4th-5th June 2016
Caldicot Castle

Henry Ashbury

Henry’s first forage was aged eight when his maternal Grandfather fed him hawthorn buds which he called ''Bread and Cheese''. At that time he spent time with both his granddads during his holidays and they both took him foraging. At the age of ten, Henry moved to the Isles of Scilly where he met Vernon Thompson who was to change his life. He took him shrimping, cockling, picking sea spinach and wild watercress. There were also several mushrooms on the island including giant puffballs, field mushrooms and bay boletus.
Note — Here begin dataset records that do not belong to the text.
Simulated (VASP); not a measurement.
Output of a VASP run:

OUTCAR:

Henry has continued foraging throughout his life as well as spending twenty-four years in the Royal Navy. When Henry moved to Monmouthshire he realised what a fantastic place it was. He decided to use his skills as a forager to earn some money. He was worried that what had been a huge part of his life for such a long time and something that he thoroughly enjoys, would lose its magic. He shouldn't have worried the magic was still there. The county of Monmouthshire is great for foraging. Between the shores, meadows and forests there isn't much wild food that cannot be found. A big surprise for Henry was that wild vegetables salad leaves and herbs were the biggest part of his business with mushrooms second and nuts and berries third.

He started supplying the Hardwick, Crown at Whitebrook and The Llansantffraed Court Hotel, some of the finest hotels and restaurants in Monmouthshire. Sadly about three years ago Henry’s health deteriorated and he had to slow down. Henry now forages daily for Chris Harrod, Chef/Patron of the Whitebrook , Michelin starred Restaurant with Rooms in the Wye Valley. Henry says that foraging is like gardening, it is something deeply satisfying for the human condition. "When you get home with goodies and share a meal with family and friends it doesn't get any better".

Early in June 2006 Henry found Penny bun mushrooms in a wood not far from Chepstow, which was unusually early. At that time of year he would normally be harvesting salt marsh salad herbs and leaves. Marsh samphire usually grows in the same area as sea asters and sea plantains which are similar to their land cousins. One of Henry’s favourites is arrow grass which is sometimes called coriander grass. Sea blights are very popular with restaurants and in late summer they turn a lovely deep red. Not far from the muddy shore line sea spinach can be found sometimes called sea beet. Orache is another wild vegetable that changes colour and can be deep orange or lemon yellow.

Henry offers a warning “If you want to forage it is best to learn from a professional as you don’t want to eat hemlock or ragwort which are both common in Monmouthshire and very poisonous.